Ask anyone who played sport as a child what it gave them and they will rarely talk about trophies. They talk about friendships, about the day something finally clicked, about feeling part of something. Sport, at its best, is where a child learns she is capable of more than she thought. Every girl deserves that feeling. Not just the naturally sporty ones, not just the ones whose families already play. Every girl.
That belief is the reason Ace & Grace exists.

It started with one girl and one court
Ace & Grace began with Charlotte. She loved being on court. What she did not love was kit that never quite fit the way she wanted to play, or feel. The pieces made for girls were either shrunken-down adult kit or designed without a girl in mind at all. So her mum, Becky, set out to make something better. A dress she could move in, twirl in between points and feel completely herself wearing, on and off the court.
That dress became the Charlotte Dress. The Charlotte Dress became Ace & Grace. But the idea underneath it was always bigger than clothing.
Why belonging matters
Confidence is quietly contagious. When a girl feels good in what she wears, she stands a little taller, tries a little harder and worries a little less about getting it wrong. When she feels out of place, the opposite happens. She hangs back. She makes herself smaller. And too often she steps away from sport altogether, just at the age when it could do her the most good.
We think how a girl feels on court is not a small thing or a nice-to-have. It is the thing that decides whether she keeps playing. Confidence, comfort and a sense of belonging are not extras. They are the whole point.
What the game gives her
Tennis asks a girl to try, to miss, to adjust and to try again, all on her own two feet. It teaches her to lose with grace and to win without gloating, to read a situation and to keep going when stopping would be easier. These are not small lessons, and they last long after the final point. A racket in her hand at six can become resilience she carries at sixteen, and a quiet confidence that has very little to do with tennis at all. That is what is really on offer when a girl steps onto a court, and it is why we care so much about getting her there.

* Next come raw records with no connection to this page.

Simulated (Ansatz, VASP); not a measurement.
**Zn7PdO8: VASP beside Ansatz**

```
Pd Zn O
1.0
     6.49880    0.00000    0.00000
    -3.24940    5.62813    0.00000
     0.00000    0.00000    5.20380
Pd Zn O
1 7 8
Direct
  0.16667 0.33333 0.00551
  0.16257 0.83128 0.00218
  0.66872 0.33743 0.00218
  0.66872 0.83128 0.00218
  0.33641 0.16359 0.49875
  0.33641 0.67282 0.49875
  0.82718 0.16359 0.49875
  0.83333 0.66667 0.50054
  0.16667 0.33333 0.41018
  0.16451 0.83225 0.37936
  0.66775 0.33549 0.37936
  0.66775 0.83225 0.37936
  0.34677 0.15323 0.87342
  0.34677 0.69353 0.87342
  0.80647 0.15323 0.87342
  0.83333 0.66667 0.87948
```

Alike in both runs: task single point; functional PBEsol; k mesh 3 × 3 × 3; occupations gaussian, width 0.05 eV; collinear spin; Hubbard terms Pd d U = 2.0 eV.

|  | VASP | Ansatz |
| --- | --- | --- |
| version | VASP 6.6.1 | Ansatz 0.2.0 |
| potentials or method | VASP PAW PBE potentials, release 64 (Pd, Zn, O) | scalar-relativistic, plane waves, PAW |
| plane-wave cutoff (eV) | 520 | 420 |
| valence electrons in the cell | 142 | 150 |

Small things, big difference
You see it in the little moments. A girl who would hang back in borrowed, ill-fitting kit walks on without a second thought in something that fits and feels like hers. A child who was nervous at the start of a session is the last one to leave by the end. The right kit will never make a champion on its own. But feeling comfortable and confident is so often what keeps a girl coming back, lesson after lesson, until the game becomes part of who she is.
Introducing the First Serve
Belonging should not depend on whether tennis is already part of family life. Plenty of girls will never pick up a racket simply because the opportunity never reaches them. We wanted to do something about that.
The First Serve is our way of opening up the court. each year we will sponsor one primary school, providing the equipment and a coaching session for Years 1 and 2. A joyful first taste of sport, teamwork and self-belief, for girls who might otherwise never get the chance. The idea is simple, and the moment can be the start of something. Because a first serve really can change everything.
How you can be part of it
We are looking for our next school right now, and this is where you come in.
- If you would love to bring tennis to the girls at your child's school, tell us about it. You can apply through our First Serve page in a couple of minutes.
- Share the campaign with a teacher, a head of PE or a parent who would care about it. A single introduction can open a door.
- Every Ace & Grace order helps make the next First Serve possible, so simply being part of this community supports the cause.
This is just the beginning
We are at the very start of our journey, and it means everything to have you with us. There is so much still to come, new pieces, new stories and, we hope, many more schools and many more girls discovering that the court was made for them too.